Big-Time Fight Over St. Regis Retail; Chera Cries ‘Conspiracy’ in Lawsuit
Dana Rubinstein Nov. 10, 2009, 3:16 p.m.
Crown Acquisitions chairman Stanley Chera, owner of 15 million square feet of real estate, may have recently added a few of New York’s most valuable retail properties to his portfolio: three exclusive Fifth Avenue storefronts occupied by Bottega Veneta, Pucci and De Beers. But that hasn’t stopped him from accusing his onetime business associates of a Machiavellian “civil conspiracy” to cut him out of the group that was initially vying for ownership of the coveted retail space.
Mr. Chera has filed, not one, but two lawsuits against the Jackson Group’s Jack and Ike Chehebar; landlord Jeff Sutton; landlord Alex Adjmi; and developers Bobby and Stan Cayre. He alleges the aforementioned “civil” conspiracy, along with breach of contract, fraud, breach of fiduciary duties and the like. The first lawsuit, filed on Aug. 10, was voluntarily withdrawn the following day. The second lawsuit was filed on Aug. 27, and expanded upon in a lengthy complaint filed Oct. 13.
Perhaps it was inevitable that one of the few transactions of note in this ugly real estate environment should engender so much ugliness. Common sense would dictate that where there is scarcity of investment opportunities, conflict ensues.
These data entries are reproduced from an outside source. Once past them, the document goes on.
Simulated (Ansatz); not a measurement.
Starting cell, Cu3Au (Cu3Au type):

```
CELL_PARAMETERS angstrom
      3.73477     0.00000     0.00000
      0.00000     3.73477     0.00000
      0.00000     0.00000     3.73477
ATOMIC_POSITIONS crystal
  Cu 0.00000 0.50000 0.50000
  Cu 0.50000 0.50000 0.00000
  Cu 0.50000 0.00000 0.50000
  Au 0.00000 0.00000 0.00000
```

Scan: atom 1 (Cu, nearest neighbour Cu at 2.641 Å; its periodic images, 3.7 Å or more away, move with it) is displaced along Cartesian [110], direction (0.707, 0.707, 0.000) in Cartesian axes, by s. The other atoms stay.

In the shell-shocked spring of ’09, Ike Chehebar apparently created his own opportunity, approaching Starwood Hotels & Resort, the owner of the St. Regis Hotel and the adjoining retail condo, about purchasing the storefronts, according to Mr. Chera. The storefronts were not on the market, though following Mr. Chehebar’s approach, Starwood hired CB Richard Ellis’ mercurial investment chief, Darcy Stacom.
Starwood agreed to negotiate, provided Mr. Chera join the investment team to give it some professional heft, according to the suit. Together, they formed C&C Fifth Avenue LLC, “for the sole purpose of acquiring, leasing, financing and managing the Retail Condominium.” Messrs. Chehebar and Chera signed a June 10 letter of agreement. Mr. Chera asserts that he complied with all aspects of that agreement, while the Jackson Group et al. did not.
The investment group, which ultimately came to include Messrs. Sutton, Adjmi and Cayre, offered to pay $130 million for the property, according to the suit. Starwood accepted.
And then the defendants asked Mr. Chera to leave, offering him a $2.5 million exit fee, he claims in his lawsuit. He agreed. But, he says, they never paid him. Meanwhile, according to the purchase agreement, C&C had to make a $15 million deposit by Aug. 11. But, says the suit, “Defendants failed to deposit the funds as they had promised and as they were obligated to do.”
Why would they do such things? Enter Machiavelli.
“Defendants understood that they could learn valuable information about Starwood, Starwood’s pressure points, and, ultimately, how to leverage the best deal for themselves with Starwood, if they were on the inside of the joint venture with Plaintiff,” Mr. Chera’s suit claims. “They also knew that they could benefit tremendously from Plaintiff’s industry expertise as well as from the fruits of Plaintiff’s labor.”
No response has yet been filed in that case.
But in a response of another sort, on Oct. 6, the Jackson Group LLC filed a countersuit against Crown Acquisitions, making startlingly similar allegations: to wit, that Crown violated the terms of the June 10 agreement, which supposedly gave all decision-making authority to the Jackson Group, and that Mr. Chera cut Jackson Group’s principals out of the deal. They’re seeking at least $30 million in damages and an injunction against the closing of the purchase.
They didn’t get that last demand. Mr. Chera, partnering with the Feil Organization and Lloyd Goldman, closed on the purchase of the retail condominiums on Nov. 4 for $117 million. A valedictory press release announcing its closure was released the following day.